Even after the ratification of the 19th Amendment, Jim Crow state laws meant that Black Americans were in many cases still unable to exercise the right to vote. So as white suffragist groups disbanded, the burden fell to Black women’s groups to keep marching to achieve full voting rights. And they did.
In the 1920s and 1930s, Mary Church Terrell and Nannie Helen Burroughs were key leaders of organizations for Black women voters, and educators like Septima Clark set up citizenship schools to prepare women for the obstacles they would face trying to vote. Other Black women created their own newspapers, magazines, and pamphlets, to publicize their fight for voting rights.
Black women carried on these voter-education efforts through the early 1960s, at churches and bus stops and beauty shops, on farms and at community meetings. But they rarely became household names, especially as the male leaders of the fight for voting rights were the spokespeople who talked to and got quoted in news outlets, and there was a lot of chauvinism, as the late Congressman John Lewis pointed out in his memoir.
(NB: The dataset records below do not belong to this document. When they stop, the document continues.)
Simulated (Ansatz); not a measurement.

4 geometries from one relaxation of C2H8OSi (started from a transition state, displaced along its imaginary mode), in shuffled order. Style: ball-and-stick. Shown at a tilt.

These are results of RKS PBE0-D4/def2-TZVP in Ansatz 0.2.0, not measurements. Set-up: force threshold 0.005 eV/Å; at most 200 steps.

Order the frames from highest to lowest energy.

One of the most powerful voices for Black women’s voting rights came out of this period, when, at a community meeting at a church in rural Mississippi in 1962, a sharecropper in her 40s named Fannie Lou Hamer found out she could register to vote. Though she lost her job for doing so, she gained a reputation as one of the most important voting rights activists of the 1960s. As a Student Nonviolent Coordinating Committee field secretary, she crisscrossed the country speaking to fellow Black farm workers about the importance of voting. “When Hamer became aware of her constitutional rights, she was determined to use them,” historian Keisha N. Blain, who is working on a biography of Hamer, has written for TIME. “But even more, she wanted to ensure that others would also benefit from this knowledge.”
In her story, experts see many parallels to the women who organized the vote in Georgia this year.
“Like Fannie Lou Hamer, Stacey Abrams didn’t let people who turned her away or cheated the system, she didn’t let that stop her,” says Berry.
In 2013, the Supreme Court invalidated part of the 1965 Voting Rights Act, the law that had brought to fruition many of the goals of Hamer and her peers. That change helped shape the world in which voting rights activists like Abrams do their work. On Nov. 9, Abrams tweeted that her get-out-the-vote organization Fair Fight had raised $6 million in three days for those races. Georgia organizers’ efforts paid off in the Jan. 5, 2021, U.S. Senate run-off elections. Black turnout was key to helping Democrats Rev. Raphael Warnock and Jon Ossoff win their races, allowing their party to regain control of the U.S. Senate.
That dedication to moving forward is one these historians recognize in the women who paved the way for today’s activists—and, they point out, there’s another parallel too: that often under-recognized voter-encouragement work by Black women stands to impact people of all races and genders.
“It’s been left up to Black women not just to open up the door for themselves, but in opening up the door for themselves they open up the door for every other women of color, white women included,” says Jackson. “We deserve to count and to matter and to have our voices heard, and the only way you can do that politically is with a vote.”